Hoeven Presses for Increased Rail Safety, Timely Action at Senate Commerce Committee Hearing

WASHINGTON – Senator John Hoeven today pressed rail industry officials and regulators for a comprehensive and timely plan to enhance safety measures for transporting petroleum products by rail. The hearing examined the current state of rail safety on the nation’s passenger and freight rail networks, including a discussion of recent rail accidents, positive train control implementation and other measure to improve rail safety.

“Producing more oil and gas is creating jobs, helping to grow our economy and making our nation more secure, but there is a real need to build the infrastructure necessary to transport that energy safely,” Hoeven said. “We need a comprehensive approach that both prevents derailments, and if a derailment occurs, that minimizes the risk of fire or explosion. Everybody has a role here – the railroads, the regulators and the shippers. We’ve got to work together to get this done.

“That means making sure we have enough inspectors, that we have properly designed tanker cars and that the railroads accurately identify their products and use the safest routes to deliver them. While we do all we can to prevent an accident, we also need to ensure that we have properly trained responders when an accident occurs.”

Testifying at the hearing were Joseph Szabo, Administrator, Federal Railroad Administration; Cynthia Quarterman, Administrator, Pipeline and Hazardous Materials Safety Administration; Christopher Hart, Vice Chairman, National Transportation Safety Board; Geoffrey Blackwell, Chief, Office of Native Affairs and Policy, Federal Communications Commission; Prentiss Searles, American Petroleum Institute; and Ed Hamberger, President and Chief Executive Officer, Association of American Railroads.

Key points Hoeven pressed at the hearing include:

  • Adequate staff and resources for inspections. As a member of the Appropriations Committee, Hoeven secured support for an additional 45 inspectors at the FRA, and asked what other steps FRA is taking in terms of manpower and technology to improve inspections.
  • PHMSA testing of Bakken crude for proper classification for transport. Hoeven said it is important that the right product go in the right tanker car to maximize safety.
  • Timely rulemaking for construction of new, safer railcars. In December 2012, Hoeven wrote to PHMSA Administrator Quarterman asking her to expedite the rules governing construction of new, safer tanker cars. At today’s hearing, Hoeven pushed her to work with the railroads and shippers to get to a rule so that the industry has certainty to move to the newer cars as soon as possible. Currently, 40 percent of the tanker cars in service are the newer, safer CPC-1232 cars manufactured after 2011, and last month, the AAR said it will work to double that to 60 percent by 2015.
  • Implementation of Positive Train Control (PTC) technology, which monitors and controls train movements to provide increased safety. The concept behind PTC is that the train receives information about its location and where it is allowed to safely travel. FRA Administrator Joseph Szabo today testified that the industry won’t complete implementation of PTC because the review process by the Federal Communications Commission (FCC) is taking too long. Hoeven questioned FCC’s delay in approving the siting of the 22,000 poles required to meet the congressional requirement to implement the system by 2015.

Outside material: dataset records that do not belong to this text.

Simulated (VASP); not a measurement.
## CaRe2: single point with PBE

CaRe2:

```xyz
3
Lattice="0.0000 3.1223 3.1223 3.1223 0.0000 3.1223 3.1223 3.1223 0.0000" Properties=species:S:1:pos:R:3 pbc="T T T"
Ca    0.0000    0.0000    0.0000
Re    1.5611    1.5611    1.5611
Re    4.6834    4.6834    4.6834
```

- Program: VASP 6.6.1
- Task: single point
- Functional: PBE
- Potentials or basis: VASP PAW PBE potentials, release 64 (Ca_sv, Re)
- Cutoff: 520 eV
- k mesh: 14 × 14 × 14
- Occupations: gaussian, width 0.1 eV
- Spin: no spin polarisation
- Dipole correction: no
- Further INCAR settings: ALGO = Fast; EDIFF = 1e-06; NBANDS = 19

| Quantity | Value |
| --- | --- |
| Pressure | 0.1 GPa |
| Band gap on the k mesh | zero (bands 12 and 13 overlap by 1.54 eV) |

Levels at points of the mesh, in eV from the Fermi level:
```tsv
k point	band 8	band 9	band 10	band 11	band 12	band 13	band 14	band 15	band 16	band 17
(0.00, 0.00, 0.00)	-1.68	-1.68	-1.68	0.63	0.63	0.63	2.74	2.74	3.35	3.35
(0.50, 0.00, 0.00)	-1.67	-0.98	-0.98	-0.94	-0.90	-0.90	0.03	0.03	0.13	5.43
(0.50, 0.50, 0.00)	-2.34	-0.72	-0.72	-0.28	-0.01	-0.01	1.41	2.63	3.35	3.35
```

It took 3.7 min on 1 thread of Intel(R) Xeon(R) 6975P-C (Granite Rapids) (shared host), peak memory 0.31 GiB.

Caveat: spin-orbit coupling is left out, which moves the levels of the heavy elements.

In January, Hoeven organized a meeting with Quarterman, Department of Transportation Secretary Anthony Foxx, who oversees PHMSA, and a group of industry leaders. The group met a week later, with Foxx, Quarterman and Szabo, as well as oil and rail industry leaders to develop strategies to prevent derailments and to reduce the risk of fire or explosions should a derailment occur.

During the past few years, Hoeven has been working closely with the various federal, state and local officials responsible for rail safety, including the FRA, U.S. Department of Transportation, PHMSA and the National Transportation Safety Board, to push for the speedy and effective implementation of long-overdue policies needed to prevent rail accidents.